For all of the “growing up” that the security industry has done in recent years it is amazing that proper distinctions are not being made when it comes to testing. No, not that testing, security testing. See, it demonstrates the point. When I say security testing all sorts of concepts are cognitively connected in that moment. Unfortunately, these connections are different for each of us. When some hear security testing they may think of using a new and improved fantastic commercial tool that produces beautiful output. Others think of an uber hacker sitting in a dimly lit room reading the network-byte-ordered data from some super secret application protocol. Yet others have never heard of the term security testing. Instead, they think you’re talking about pen-testing which, for the purposes of this discussion, is a fine synonym. The challenge is not with the definitions per se, but with the perceived effectiveness.

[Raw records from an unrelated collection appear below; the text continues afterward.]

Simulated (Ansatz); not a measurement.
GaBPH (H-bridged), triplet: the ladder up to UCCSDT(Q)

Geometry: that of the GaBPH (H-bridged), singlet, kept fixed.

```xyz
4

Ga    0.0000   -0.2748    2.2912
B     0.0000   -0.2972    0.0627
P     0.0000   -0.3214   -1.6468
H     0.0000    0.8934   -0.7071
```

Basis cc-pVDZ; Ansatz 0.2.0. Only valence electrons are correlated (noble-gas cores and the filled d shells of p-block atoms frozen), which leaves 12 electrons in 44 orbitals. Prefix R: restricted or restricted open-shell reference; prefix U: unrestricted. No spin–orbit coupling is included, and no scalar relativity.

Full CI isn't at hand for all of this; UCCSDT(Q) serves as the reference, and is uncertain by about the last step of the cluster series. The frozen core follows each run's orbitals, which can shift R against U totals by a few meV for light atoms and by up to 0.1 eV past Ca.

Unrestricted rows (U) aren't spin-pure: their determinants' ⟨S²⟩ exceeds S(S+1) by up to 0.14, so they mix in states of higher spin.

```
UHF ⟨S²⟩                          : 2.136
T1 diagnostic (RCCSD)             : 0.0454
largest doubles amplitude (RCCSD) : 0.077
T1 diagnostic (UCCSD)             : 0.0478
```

To be honest, it isn’t really the perceived effectiveness. Well it is, but let me elaborate. The challenge lies in the way in which we swap the effectiveness. Somehow we’ve managed to equate the ability of the uber hacker to find implementation bugs with that of a tool. We’ve given the tool the title of uber hacker. A title that, despite all of its merits, it cannot bear because it cannot deliver the goods. This does not mean that tools are not an expedient way to identify and respond to low-hanging fruits. They are great for that. But, sometimes it is thought that either low-hanging fruit represents the greatest risks or that this low-hanging fruit is really all the fruit there is on the tree. I don’t think this is the case and this is the problem. We cannot presume that what a tool can identify is all that there is and that what it can identify is all the low-hanging fruit there is. In the context of the tool it may be all there is, but in the context of an uber hacker or even a not-so-uber hacker it may not.

An example may help clarify what I am talking about. In a previous life we were testing an online application that was responsible for delivering sensitive documents to users with accounts. This was a manual, exploratory type of test because there were no real design documents that described the behavior. We immediately created an account and after some time visited the ‘I forgot my password screen’. The email we received looked odd. To make an exceedingly long story short, we discovered that the application was generating a pseudo-hash as the means of authenticating the user. This hash, if you can call it that, was really a simplistic Vignere cipher using the username as the key material. Of course you can imagine what happens next.

Running the variety of commercial tools out there could not find the flaw mentioned above, but we knew this. This was why we performed this ‘other’ kind of pen/security testing. Was this flaw easy to find? It was and tools were not equipped to find it. The fact is if we continue to label automated tools as uber-hackers-in-a-box, then we may be in for quite a surprise. This is why distinctions, especially with regards to pen/security testing are important. We have to be aware of how we are testing not simply that we are testing. And even with all that we have to remember that in the end test results without any identified vulnerabilities only tell us that we were unable to find any and not that they do not exist.